As July 1 draws closer, with Congress planning a holiday recess, a bipartisan group of senators say they’ve come up with a possible breakthrough -- a floating rate for Staffords, the 10-year Treasury borrowing rate plus 1.85 percent.

That proposal still has the deficit-reduction element that Reid opposes; it would pare the government’s red ink by $1 billion over 10 years, according to a statement from West Virginia Democrat Joe Manchin, Maine Independent Angus King, Oklahoma Republican Tom Coburn, North Carolina Republican Richard Burr and Tennessee Republican Lamar Alexander.

Inaction Predicted

Both Senator Tom Harkin, the Iowa Democrat who chairs the Senate Health, Education, Labor & Pensions Committee, and the panel’s top Republican, Alexander, predicted that the Senate would go home for a week-long July 4 break without acting.

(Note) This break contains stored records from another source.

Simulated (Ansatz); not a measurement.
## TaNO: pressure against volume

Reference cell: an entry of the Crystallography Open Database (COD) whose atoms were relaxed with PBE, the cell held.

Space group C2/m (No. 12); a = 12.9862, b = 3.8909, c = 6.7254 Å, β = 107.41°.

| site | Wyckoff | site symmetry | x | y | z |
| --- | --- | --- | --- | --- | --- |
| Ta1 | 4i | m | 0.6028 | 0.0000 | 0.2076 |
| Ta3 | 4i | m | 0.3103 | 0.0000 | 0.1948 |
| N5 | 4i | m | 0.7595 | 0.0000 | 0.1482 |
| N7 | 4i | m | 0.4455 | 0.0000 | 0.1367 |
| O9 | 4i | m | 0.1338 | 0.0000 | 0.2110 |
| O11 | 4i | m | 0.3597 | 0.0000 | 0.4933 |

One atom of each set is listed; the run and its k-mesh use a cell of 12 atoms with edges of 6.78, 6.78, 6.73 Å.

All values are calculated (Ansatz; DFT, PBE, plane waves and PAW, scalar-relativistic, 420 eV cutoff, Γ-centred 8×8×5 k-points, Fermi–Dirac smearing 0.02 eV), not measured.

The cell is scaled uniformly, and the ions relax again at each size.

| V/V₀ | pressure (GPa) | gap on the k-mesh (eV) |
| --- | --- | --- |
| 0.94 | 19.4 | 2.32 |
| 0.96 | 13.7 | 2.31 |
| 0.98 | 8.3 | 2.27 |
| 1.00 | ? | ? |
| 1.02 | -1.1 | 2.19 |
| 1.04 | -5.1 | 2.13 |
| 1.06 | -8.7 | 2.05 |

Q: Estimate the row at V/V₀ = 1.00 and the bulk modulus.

Alexander, a former U.S. education secretary, said that if lawmakers can reach a consensus this week, Congress can return July 8 and approve the change retroactively.

Neither party has been able to gain a political advantage over the other for inaction by Congress.

Unlike a year ago, “this issue has much less traction,” said political scientist Bruce Altschuler at the State University of New York at Oswego. “People don’t know who to blame. They know somebody is at fault. They are not sure who.”